This is a subject with too much heat and smoke and weird accusations of commercial motivations to boot, so lets just have this out and keep moving.

I have heard from two people that my position appears either entirely or partially influenced by IBMs interest in offering support for a milestone release, and thus I want to keep branches around so an update to a milestone can be done if someone wants it. My only response, other than "baloney", is that because SVN keeps everything, we can always bring the branch back to do an update to a milestone, so wrt what IBM wants to do, it's moot. The PMC dictates if a release happens, not the structure of SVN.

So...


I'd like to see a regular, formal policy for how we do branches and tags. it makes it easier for newcomers to understand, and for us to create a process that outlives us. We might as well rope in Jeremy's thoughts on a stable branch and an unstable branch a la Linux and Httpd as well.

To me, a tag is a pointer to some branch. It's a little different in SVN since SVN doesn't actually have branches and tags, but they are just fabricated because we're used to CVS.

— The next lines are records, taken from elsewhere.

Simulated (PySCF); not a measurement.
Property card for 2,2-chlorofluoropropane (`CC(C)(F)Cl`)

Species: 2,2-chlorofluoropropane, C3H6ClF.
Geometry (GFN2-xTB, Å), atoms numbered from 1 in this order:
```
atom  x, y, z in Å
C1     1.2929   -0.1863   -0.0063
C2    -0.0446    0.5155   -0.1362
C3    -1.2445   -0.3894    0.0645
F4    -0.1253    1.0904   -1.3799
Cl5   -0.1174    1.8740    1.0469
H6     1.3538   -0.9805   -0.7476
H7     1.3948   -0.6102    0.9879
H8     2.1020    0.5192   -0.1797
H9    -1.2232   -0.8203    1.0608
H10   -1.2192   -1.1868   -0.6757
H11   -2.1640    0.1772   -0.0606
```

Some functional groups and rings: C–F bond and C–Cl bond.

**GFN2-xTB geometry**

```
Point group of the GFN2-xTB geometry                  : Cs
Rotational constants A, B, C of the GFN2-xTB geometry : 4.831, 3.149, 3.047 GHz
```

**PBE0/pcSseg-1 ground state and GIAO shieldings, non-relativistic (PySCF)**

Will we ever let someone do an update to a release that was called "milestone"? I see no problem in letting that happen if someone wants to do it, although I think it's highly unlikely. I think that this issue is tangential to the discussion, because an update to a milestone is determined by PMC vote, not visible existence of a branch in SVN.

Some people think we need no history for milestones, but the fact is that we are trying to get people to use our milestones (not just IBM), and I think that it behooves us to provide as good user support as possible, to the extent that some users want it. Maybe we adopt an N-1 policy for milestones? So if we release M5, we keep M4 around, and delete M3, M2, M1. if we release m6, we delete M4, etc.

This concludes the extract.